"I mean, we give lip service to the notion that these international norms are important." - President, Barack Obama, September 4, 2013.
But they may not be the ones you are thinking of.
To fully understand what is at play, it is necessary to largely ignore the US corporate media rabble, which continues to echo State Department and White House repetitions of the official, carefully tailored line of reasoning and moralizing without serious analysis or critique of the quite obvious underlying logic.
The US is not simply attacking Syria because chemical weapons were used and “1,429 civilians and 426 children” died, though this is the assumed, legitimate pretext.
So what is it?
In May 2013, Carla del Ponte acting in her capacity as inspector for the UN High Commissioner on Human rights published a report suggesting that rebel forces had used Sarin. The report was not conclusive, but the testimonial evidence remains as part of the public record on the issue and makes the picture unclear as to who, what and when regarding chemical weapons use, prior to the August 21st events in East Ghouta.
What is happening in Syria is a war; a complex war and perhaps a number of simultaneous wars at once. “Civil war” seems to be an understatement. Nonetheless, it is a war with two primary opposing sides: one having multiple competing factions and the other being the current Syrian government.
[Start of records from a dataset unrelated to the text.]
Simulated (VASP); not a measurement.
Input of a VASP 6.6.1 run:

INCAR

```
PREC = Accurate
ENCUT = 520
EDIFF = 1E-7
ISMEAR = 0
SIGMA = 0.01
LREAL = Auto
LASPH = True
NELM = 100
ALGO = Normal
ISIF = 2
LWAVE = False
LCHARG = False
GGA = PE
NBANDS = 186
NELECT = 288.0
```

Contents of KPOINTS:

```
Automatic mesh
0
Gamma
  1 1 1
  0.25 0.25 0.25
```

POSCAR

Each side has allies. On the rebel side are the Saudi Arabian and US funding and intelligence operations along with various factions, including al Qaeda affiliated jihadists - Jabhat al Nusra is one - and on the side of the Assad regime and its army are Iran and Russia supplying arms, funds and intelligence, with Hezbollah playing an assisting combat role.
The US knew of the May reports and dismissed them. The Russians called for further investigation. The dismissal meant that the use of chemical weapons would be, for the time, accepted; at least accepted to the extent that military action was not publicly contemplated as a response.
Once a single incident, East Ghouta, emerged and it seemed likely that a military unit of the Assad regime used chemical weapons, the calls for military strikes began. Despite the fact that the origin of the intelligence reports remained a muddled affair, the pace quickened and within hours, not days, the Obama Administration began making its case for immediate, US military strikes. Options had been drafted by the Joint Chiefs and were discussed in press briefings.
What seems to have not been anticipated was the public resistance to military action, not just in the US, but also in European nations and NATO. The British House of Commons no-vote after Prime Minister David Cameron’s impassioned plea there seemed to come as a jolt to the administration and the pace slowed.
Accentuating the point, John Kerry, front man for the administration, was caught metaphorically leaning off of the curb, thinking he was stepping down on terra firma then suddenly flailing his arms to not fall down when it was announced that, after all, the president would seek a vote in Congress.
Problematically, the US intelligence report is lacking in details, is not completely consistent with even the French and British intelligence reports on the same incident and has not been verified to be independent and conducted by certified experts. John Kerry, in his Colin Powell moment, went on record with an exact number of casualties: 1,429 dead, including 426 children. Nowhere else can these numbers be found. The French intelligence report released on September 2, indicates a number of 281 fatalities, while British intelligence reported “at least 350,” still less than a quarter of the number stated by the US. These inconsistencies and others throw the US version of events into question. The burden of proof is high as it should be. The WMD fiasco of the Iraq invasion has the American public and the world at large skeptical about US intelligence assessments and intentions.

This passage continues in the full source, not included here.